However, I have loop termination condition i < len(l). Then why I am getting such error?
You are reducing the length of your list l as you iterate over it, so as you approach the end of your indices in the range statement, some of those indices are no longer valid.
It looks like what you want to do is:
l = [x for x in l if x != 0]
which will return a copy of l without any of the elements that were zero (that operation is called a list comprehension, by the way). You could even shorten that last part to just if x, since non-zero numbers evaluate to True.
There is no such thing as a loop termination condition of i < len(l), in the way you've written the code, because len(l) is precalculated before the loop, not re-evaluated on each iteration. You could write it in such a way, however:
i = 0
while i < len(l):
if l[i] == 0:
l.pop(i)
else:
i += 1
The expression len(l) is evaluated only one time, at the moment the range() builtin is evaluated. The range object constructed at that time does not change; it can't possibly know anything about the object l.

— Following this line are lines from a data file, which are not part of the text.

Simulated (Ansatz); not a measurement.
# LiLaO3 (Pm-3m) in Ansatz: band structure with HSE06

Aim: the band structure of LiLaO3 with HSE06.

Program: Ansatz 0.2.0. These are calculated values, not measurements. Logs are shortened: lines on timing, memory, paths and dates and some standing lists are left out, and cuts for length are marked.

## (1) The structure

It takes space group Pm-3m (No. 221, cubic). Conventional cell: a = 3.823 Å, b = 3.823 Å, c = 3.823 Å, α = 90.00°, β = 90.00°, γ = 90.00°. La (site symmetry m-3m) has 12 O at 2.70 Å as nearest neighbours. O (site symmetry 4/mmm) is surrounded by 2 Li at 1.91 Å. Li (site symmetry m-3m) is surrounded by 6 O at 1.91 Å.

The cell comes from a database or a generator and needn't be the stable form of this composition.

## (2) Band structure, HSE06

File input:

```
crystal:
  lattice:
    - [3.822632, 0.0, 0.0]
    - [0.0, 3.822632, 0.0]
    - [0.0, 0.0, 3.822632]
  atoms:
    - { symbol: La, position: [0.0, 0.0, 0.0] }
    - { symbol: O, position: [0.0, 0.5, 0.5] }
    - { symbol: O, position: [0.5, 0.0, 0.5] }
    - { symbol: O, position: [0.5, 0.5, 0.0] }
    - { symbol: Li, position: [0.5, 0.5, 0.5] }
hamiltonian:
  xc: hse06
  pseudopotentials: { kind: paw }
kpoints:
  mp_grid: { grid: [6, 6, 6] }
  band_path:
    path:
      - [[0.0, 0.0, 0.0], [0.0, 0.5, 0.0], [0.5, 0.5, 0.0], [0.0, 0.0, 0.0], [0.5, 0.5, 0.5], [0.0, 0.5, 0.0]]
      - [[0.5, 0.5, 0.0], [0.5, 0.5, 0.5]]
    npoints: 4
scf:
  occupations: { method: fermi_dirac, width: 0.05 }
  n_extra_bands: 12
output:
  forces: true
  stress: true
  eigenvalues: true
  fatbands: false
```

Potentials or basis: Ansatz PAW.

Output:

P.S. l is a lousy name for a value! It looks like the numeral 1, or the capital letter I.
You're changing the size of the list while iterating over it, which is probably not what you want and is the cause of your error.
Edit: As others have answered and commented, list comprehensions are better as a first choice and especially so in response to this question. I offered this as an alternative for that reason, and while not the best answer, it still solves the problem.
So on that note, you could also use filter, which allows you to call a function to evaluate the items in the list you don't want.
Example:
>>> l = [1,2,3,0,0,1]
>>> filter(lambda x: x > 0, l)
[1, 2, 3]
Live and learn. Simple is better, except when you need things to be complex.
What Mark Rushakoff said is true, but if you iterate in the opposite direction, it is possible to remove elements from the list in the for-loop as well. E.g.,
x = [1,2,3,0,0,1]
for i in range(len(x)-1, -1, -1):
if x[i] == 0:
x.pop(i)
It's like a tall building that falls from top to bottom: even if it is in the middle of collapse, you still can "enter" into it and visit yet-to-be-collapsed floors.
I think the best way to solve this problem is:
l = [1, 2, 3, 0, 0, 1]
while 0 in l:
l.remove(0)
Instead of iterating over list I remove 0 until there aren't any 0 in list
List comprehension will lead you to a solution.
But the right way to copy a object in python is using python module copy - Shallow and deep copy operations.
l=[1,2,3,0,0,1]
for i in range(0,len(l)):
if l[i]==0:
l.pop(i)
If instead of this,
import copy
l=[1,2,3,0,0,1]
duplicate_l = copy.copy(l)
for i in range(0,len(l)):
if l[i]==0:
m.remove(i)
l = m
Then, your own code would have worked.
But for optimization, list comprehension is a good solution.
The problem was that you attempted to modify the list you were referencing within the loop that used the list len(). When you remove the item from the list, then the new len() is calculated on the next loop.
For example, after the first run, when you removed (i) using l.pop(i), that happened successfully but on the next loop the length of the list has changed so all index numbers have been shifted. To a certain point the loop attempts to run over a shorted list throwing the error.
Doing this outside the loop works, however it would be better to build and new list by first declaring and empty list before the loop, and later within the loop append everything you want to keep to the new list.
For those of you who may have come to the same problem.
I am using python 3.3.5. The above solution of using while loop did not work for me. Even if i put print (i) after len(l) it gave me an error. I ran the same code in command line (shell)[ window that pops up when we run a function] it runs without error. What i did was calculated len(l) outside the function in main program and passed the length as a parameter. It worked. Python is weird sometimes.
I think most solutions talk here about List Comprehension, but if you'd like to perform in place deletion and keep the space complexity to O(1); The solution is:
i = 0
for j in range(len(arr)):
if (arr[j] != 0):
arr[i] = arr[j]
i +=1
arr = arr[:i]
x=[]
x = [int(i) for i in input().split()]
i = 0
while i < len(x):
print(x[i])
if(x[i]%5)==0:
del x[i]
else:
i += 1
print(*x)
Code:
while True:
n += 1
try:
DATA[n]['message']['text']
except:
key = DATA[n-1]['message']['text']
break
Console :
Traceback (most recent call last):
File "botnet.py", line 82, in <module>
key =DATA[n-1]['message']['text']
IndexError: list index out of range
I recently had a similar problem and I found that I need to decrease the list index by one.
So instead of:
if l[i]==0:
You can try:
if l[i-1]==0:
Because the list indices start at 0 and your range will go just one above that.